Lie's theorem in characteristic $p$ Let $K$ be an algebraically closed field with characteristic $0$ and $V$ be a Lie sub-algebra of $M_n(K)$, the $n\times n$ matrices over $K$. If $V$ is solvable, then, according to Lie's theorem, $V$ is triangularizable. Is this result still true, in other words does Lie's theorem remain true, if $K$ has characteristic $p$ where $p>n$ ? Does there exist some reference ? 
For instance, the Jacobson's lemma, related to nilpotent matrices, is valid if $p>n$.
More generally, what do you think about the following assertion: results related to Lie algebras, that are true in characteristic $0$, are true in characteristic $p$ provided we stick to vector spaces of dimension $n<p$?
I ask the question because, very often in linear algebra papers, the underlying field is $\mathbb{C}$; yet, quite often, these results can  be generalized to fields of characteristic $0$ and even of characteristic $p$. In particular, the question arises whether an algorithm written for a field with $\mathrm{char}(K)=0$ can also apply when $\mathrm{char}(K)=p>0$. In general, when I ask  authors I get no clear answer.
 A: Lie’s theorem indeed still holds in positive characteristic provided the dimension of the vector space is less than the characteristic. For reference see, for example, the remark before example $81$ in http://math.berkeley.edu/~reb/courses/261/11.pdf, It is indeed often the case that results being true in characteristic zero, remain true for $p$ larger than the dimension of the vector space (or larger than the Coxeter number for simple Lie algebras). On the other hand there may be many results from the modular world where we need to be careful with such a statement. The classification of simple Lie algebras from characteristic zero does not remain true for large $p$.
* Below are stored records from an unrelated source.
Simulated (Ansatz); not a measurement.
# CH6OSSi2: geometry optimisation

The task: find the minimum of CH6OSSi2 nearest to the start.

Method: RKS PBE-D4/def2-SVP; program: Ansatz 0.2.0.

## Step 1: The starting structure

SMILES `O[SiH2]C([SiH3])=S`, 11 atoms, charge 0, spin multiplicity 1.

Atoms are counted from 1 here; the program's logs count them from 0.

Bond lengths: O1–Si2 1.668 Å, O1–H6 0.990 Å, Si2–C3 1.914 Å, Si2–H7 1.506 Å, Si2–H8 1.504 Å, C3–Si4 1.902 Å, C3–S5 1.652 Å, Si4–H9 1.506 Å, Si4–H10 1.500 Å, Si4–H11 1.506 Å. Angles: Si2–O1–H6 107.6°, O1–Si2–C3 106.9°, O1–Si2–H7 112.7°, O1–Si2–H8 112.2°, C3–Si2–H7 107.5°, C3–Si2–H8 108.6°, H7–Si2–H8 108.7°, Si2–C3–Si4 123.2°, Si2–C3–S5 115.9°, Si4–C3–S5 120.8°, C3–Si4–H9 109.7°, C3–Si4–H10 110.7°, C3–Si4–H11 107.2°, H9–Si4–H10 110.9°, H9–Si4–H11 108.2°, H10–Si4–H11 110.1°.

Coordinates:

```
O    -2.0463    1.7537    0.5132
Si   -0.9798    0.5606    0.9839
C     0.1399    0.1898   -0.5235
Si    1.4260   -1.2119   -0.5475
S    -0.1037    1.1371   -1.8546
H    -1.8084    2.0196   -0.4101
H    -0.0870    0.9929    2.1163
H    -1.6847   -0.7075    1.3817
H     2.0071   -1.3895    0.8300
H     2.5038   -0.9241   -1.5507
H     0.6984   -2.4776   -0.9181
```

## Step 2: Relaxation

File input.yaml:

A: This is addressed in G. Seligman's Modular Lie Algebras, chapter V §1, with more references therein. In particular Seligman writes "some of the proofs referred to above [among them is Jacobson's in Lie Algebras, pp. 43--50] are still applicable when the degree of the matrices is less than the characteristic". He also discusses (non-)validity of some corollaries of Lie's theorem in prime characteristic.